My years in the corporate world gave me ample opportunity to analyze why some people would move up the corporate ladder and others wouldn’t.
The successful ones were not working harder and didn’t necessarily embrace office politics.
But they all have an approach and mindset that helped them stand out as more effective and proactive than the average workers.
The good news is that you can easily apply their recipe to success. And, it has many parallels with how successful product teams are approaching continuous product development.
Let me explain:
The best product teams know how to turn ideas into valuable, feasible, usable, and viable products. They do so by materializing their ideas into models or working prototypes. They share these artifacts with their target audiences. Then, they analyze the response and adjust as needed until they get it right.
It’s reasonable to think you would draw positive results if you could apply this very same approach to the next assignment your manager is giving you. Unfortunately, I’ve observed the following unfortunate sequence of events happen too often:
– Your manager gives you a specific task or project.
– You’re on it, entirely focused, and working as fast as you can.
– You blindly deliver the work to the boss, only to realize that you missed some subtleties and the result is not how she wanted it to be.

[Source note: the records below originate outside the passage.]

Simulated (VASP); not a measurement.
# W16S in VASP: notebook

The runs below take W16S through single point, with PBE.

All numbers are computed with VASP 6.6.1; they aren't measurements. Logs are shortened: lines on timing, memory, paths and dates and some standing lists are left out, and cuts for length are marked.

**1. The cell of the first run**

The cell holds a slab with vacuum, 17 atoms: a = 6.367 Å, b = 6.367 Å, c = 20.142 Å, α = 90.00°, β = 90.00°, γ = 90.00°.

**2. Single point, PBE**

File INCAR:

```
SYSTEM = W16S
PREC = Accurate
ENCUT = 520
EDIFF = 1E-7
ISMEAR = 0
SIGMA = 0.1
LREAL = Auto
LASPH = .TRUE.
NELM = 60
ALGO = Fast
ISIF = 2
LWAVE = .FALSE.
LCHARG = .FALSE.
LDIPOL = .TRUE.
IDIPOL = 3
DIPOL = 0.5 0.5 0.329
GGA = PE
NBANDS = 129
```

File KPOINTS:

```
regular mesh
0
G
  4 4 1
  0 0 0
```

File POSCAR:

– You spend more cycles on rework. Everyone is getting frustrated, and trust is damaged.
– Forget the ladder, you won’t be promoted any time soon.
Instead, the successful ones follow the same steps as the best product teams:
1- Ask the manager plenty of clarifying questions upfront.
2 – Work on the structure of the task at hand first, turning the assignment into an outline or a mockup.
3 – Share such artifacts with the boss and collect her feedback.
4 – Leverage inputs to get a better idea of the scope and provide a more realistic timeline for completion.
5 – Keep the boss apprised as they progress. If things don’t go as planned, they break the bad news early on and develop alternatives.
6 – End up better understanding what the manager expects, and deliver on it while limiting costly rework.
7 – With trust established, the boss will give them more prominent responsibilities. They’re becoming the obvious choice for the next promotion and don’t even need to ask for it!
So, remember this parallel with how the best product teams turn ideas into successful products.
Qualify the ideas thrown at you, test your potential solutions, and iterate.
People around you will soon recognize your value-add, and chances are you’ll stand out, grow and climb up that corporate ladder.